Follow Golden Hill Road to Kam Shan Family Walk

Kam Shan Road will eventually begin to slope upward. Stay on it until you arrive at the 'Kam Shan Family Walk' arch.

On the way up, you should ignore the 'Kam Shan Tree Walk' arch beside the pavilion, go past the picnic area, follow the 'Kam Shan Family Walk' sign and eventually head under the 'Kam Shan Family Walk' arch and begin following the trail there.

Don't miss the stellar views of Beacon Hill and Lion Rock before entering the trail!

The Family Walk Trail

About five minutes after beginning the trail, avoid the stairs that appear to your left. Keep going straight and you'll be following MacLehose Stage 6.

This portion of the hike is on natural dirt trails and treats you to lush greenery the whole way. From wild coffee to bamboo, you'll be spoilt for how relaxed, quiet and lush this particular trail is.
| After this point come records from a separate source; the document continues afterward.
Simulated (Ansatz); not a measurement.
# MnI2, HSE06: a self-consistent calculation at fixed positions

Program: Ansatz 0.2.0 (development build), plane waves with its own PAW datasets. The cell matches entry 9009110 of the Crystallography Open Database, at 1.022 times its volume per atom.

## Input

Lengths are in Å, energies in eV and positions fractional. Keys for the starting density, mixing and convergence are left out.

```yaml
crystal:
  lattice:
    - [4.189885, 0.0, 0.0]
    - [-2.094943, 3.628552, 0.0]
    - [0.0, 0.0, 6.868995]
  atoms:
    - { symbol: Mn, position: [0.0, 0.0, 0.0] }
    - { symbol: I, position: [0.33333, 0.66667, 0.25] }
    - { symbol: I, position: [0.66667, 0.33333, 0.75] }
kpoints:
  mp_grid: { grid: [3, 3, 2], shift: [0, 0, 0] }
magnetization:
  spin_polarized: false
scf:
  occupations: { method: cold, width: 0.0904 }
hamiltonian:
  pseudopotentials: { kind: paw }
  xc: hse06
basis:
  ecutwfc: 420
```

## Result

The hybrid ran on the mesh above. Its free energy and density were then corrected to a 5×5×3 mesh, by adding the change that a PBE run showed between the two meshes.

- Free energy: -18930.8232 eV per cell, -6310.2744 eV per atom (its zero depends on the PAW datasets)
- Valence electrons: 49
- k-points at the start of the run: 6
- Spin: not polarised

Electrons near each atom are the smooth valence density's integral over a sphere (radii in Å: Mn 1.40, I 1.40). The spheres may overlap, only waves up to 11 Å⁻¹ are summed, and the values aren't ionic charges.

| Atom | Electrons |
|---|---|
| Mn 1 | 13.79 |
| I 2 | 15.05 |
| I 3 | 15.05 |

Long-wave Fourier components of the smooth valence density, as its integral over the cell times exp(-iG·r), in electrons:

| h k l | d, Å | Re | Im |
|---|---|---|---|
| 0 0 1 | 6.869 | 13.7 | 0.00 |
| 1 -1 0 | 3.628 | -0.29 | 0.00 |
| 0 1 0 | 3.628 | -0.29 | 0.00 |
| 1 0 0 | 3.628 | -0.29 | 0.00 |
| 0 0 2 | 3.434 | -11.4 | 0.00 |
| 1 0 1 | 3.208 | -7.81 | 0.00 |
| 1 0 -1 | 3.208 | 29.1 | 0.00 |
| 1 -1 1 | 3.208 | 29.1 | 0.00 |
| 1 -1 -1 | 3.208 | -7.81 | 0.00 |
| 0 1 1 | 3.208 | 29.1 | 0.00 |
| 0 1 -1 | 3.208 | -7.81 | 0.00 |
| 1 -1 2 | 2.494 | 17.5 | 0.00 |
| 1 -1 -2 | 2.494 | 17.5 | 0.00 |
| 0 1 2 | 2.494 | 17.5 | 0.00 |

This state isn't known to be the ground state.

It's also incredibly easy and is a great hike for kids to fall in love with nature. On the trail, you'll pass by small little gurgling streams and encounter several really vibrant butterflies! I was also lucky enough to spot a huge moth that fascinated me.

The trail takes about 40-45 minutes to complete, after which you'll have descended back to Tai Po Road. Turn left and you'll be at a bus stop in minutes.

Getting Back

From the bus stop, get either the number 72 or 81 bus back to civilization. Make sure you're on the correct side of the road or else you'll head into the totally wrong district!